Why do we replace the existing Hive CLI?
Hive CLI is a legacy tool which had two main use cases. One is served as a thick client for SQL on Hadoop and another is as a command line tool for HiveServer1. HiveServer1 is already deprecated and removed from Hive code base, so use case #2 is out of the question. For #1, Beeline provides or is supposed to provide equal functionality, yet is implemented differently from Hive CLI.
As it has been a while that Hive community has been recommending Beeline + HS2 configuration, ideally we should deprecating Hive CLI. Because of wide use of Hive CLI, we instead propose replacing Hive CLI's implementation with Beeline plus embedded HS2 so that Hive community only needs to maintain a single code path. In this way, Hive CLI is just an alias to Beeline at either shell script level or at high code level. The goal is that no changes or minimum changes are expected from existing user scrip using Hive CLI.
Old CLI functionality support
We use beeline to implement the old CLI functionality. In case some existing CLI features are not supported in new replaced CLI, we are able to use the following command to use the deprecated CLI tool.
export USE_DEPRECATED_CLI=true
And the log4j configuration file has been changed to "beeline-log4j.properties".
CLI options support
To get help, run "hive -H
" or "hive --help
".
usage: hive -d,--define <key=value> Variable subsitution to apply to hive commands. e.g. -d A=B or --define A=B --database <databasename> Specify the database to use -e <quoted-query-string> SQL from command line -f <filename> SQL from files -H,--help Print help information --hiveconf <property=value> Use value for given property --hivevar <key=value> Variable subsitution to apply to hive commands. e.g. --hivevar A=B -i <filename> Initialization SQL file -S,--silent Silent mode in interactive shell -v,--verbose Verbose mode (echo executed SQL to the console)
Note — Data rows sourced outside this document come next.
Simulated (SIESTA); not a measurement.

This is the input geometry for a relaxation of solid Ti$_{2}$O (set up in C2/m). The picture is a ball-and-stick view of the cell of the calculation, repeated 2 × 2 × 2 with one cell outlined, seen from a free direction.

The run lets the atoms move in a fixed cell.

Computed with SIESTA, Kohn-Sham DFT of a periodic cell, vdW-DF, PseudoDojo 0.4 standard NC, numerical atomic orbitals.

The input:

CLI Interactive Shell Commands support
Example for source command:
hive> source /root/test.sql; hive> show tables; numbers_bucketed test2 testavro2
CLI configuration support
Configuration Name | Supported in New CLI |
---|---|
hive.cli.errors.ignore | Yes |
hive.cli.prompt | Yes |
hive.cli.pretty.output.num.cols | No |
hive.cli.print.current.db | No |
Performance Impacts
Using the JMH to measure the average time cost when retrieving a data set, we have the following result.
Benchmark Mode Samples Score Error Units o.a.h.b.c.CliBench.BeeLineDriverBench.testSQLWithInitialFile avgt 1 1713326099.000 ? NaN ns/op o.a.h.b.c.CliBench.CliDriverBench.testSQLWithInitialFile avgt 1 1852995786.000 ? NaN ns/op
The score is the less the better since we are evaluate the cost time. And we didn't have a clear performance gap in terms of retrieving data.